Book in a nutshell: In her passionately written best-selling book Nickel and Dimed, Ehrenreich exposed the dark problems of millions of Americans who work full time at poverty-level wages. She fused her own firsthand experiences into the book after trying out several menial jobs. In her follow-up book, Bait and Switch, she made astute observations about the struggles of well-educated, white-collar workers with equally disheartening experiences in finding jobs and keeping them.

This Land Is Their Land is painted with a much broader brush. It's a collection of wit-filled musings on all that's wrong with America, which she posits is polarized between the luxurious lives of the spoiled superrich few and the hardships of everyone else.

This compilation of essays and blog entries jumps quickly between subjects, ruminating on the woes of immigrants, college students facing massive debt, the perils of outsourcing, outrageous health-care costs, workplace dictatorships and much more.

Throughout, the former New York Times columnist and freelance contributor to Harper's, The Nation and numerous other national publications offers wry suggestions as to how we can shake up the status quo - pet insurance for your children, anyone?

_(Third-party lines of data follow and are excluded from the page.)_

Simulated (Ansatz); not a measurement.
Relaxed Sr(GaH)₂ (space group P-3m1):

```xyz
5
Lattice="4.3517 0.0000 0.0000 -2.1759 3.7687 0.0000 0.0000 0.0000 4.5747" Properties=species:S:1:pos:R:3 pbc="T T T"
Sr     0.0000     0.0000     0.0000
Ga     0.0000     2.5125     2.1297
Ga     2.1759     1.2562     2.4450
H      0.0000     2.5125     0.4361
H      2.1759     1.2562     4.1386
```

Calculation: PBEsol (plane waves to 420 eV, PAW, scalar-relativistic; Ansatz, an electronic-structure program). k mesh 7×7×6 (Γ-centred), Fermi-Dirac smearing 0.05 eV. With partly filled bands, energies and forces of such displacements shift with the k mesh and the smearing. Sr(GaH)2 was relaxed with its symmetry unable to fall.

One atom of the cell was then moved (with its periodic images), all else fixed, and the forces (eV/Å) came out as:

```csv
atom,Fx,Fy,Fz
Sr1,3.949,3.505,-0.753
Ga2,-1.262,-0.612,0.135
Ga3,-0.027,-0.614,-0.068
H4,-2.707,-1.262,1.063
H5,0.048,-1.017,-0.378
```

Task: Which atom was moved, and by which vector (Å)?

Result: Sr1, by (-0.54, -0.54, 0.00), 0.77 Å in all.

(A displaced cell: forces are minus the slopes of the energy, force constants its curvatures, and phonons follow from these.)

Best tidbit: In her rant on private health insurance, the author notes that it appears to be designed only for people who are the least likely to get sick and that, rather than be considered insurance against illness, it should instead be called what she claims it is: extortion.

Pros: Ehrenreich's commentaries are the equivalent of a good shoulder-shaking for the collective American populace as she prompts readers to wake up and see all that's gone wrong with the country.

Cons: The book offers little that's startling or new. It's a rehash of so much that we already know about the lives of what many see as a growing underclass.

Final word: This book is a downer and lacks the freshness of thought that Ehrenreich displayed so brilliantly in previous works. It simply serves to remind people that they shouldn't look to improve their lives any time soon. And who wants to read that?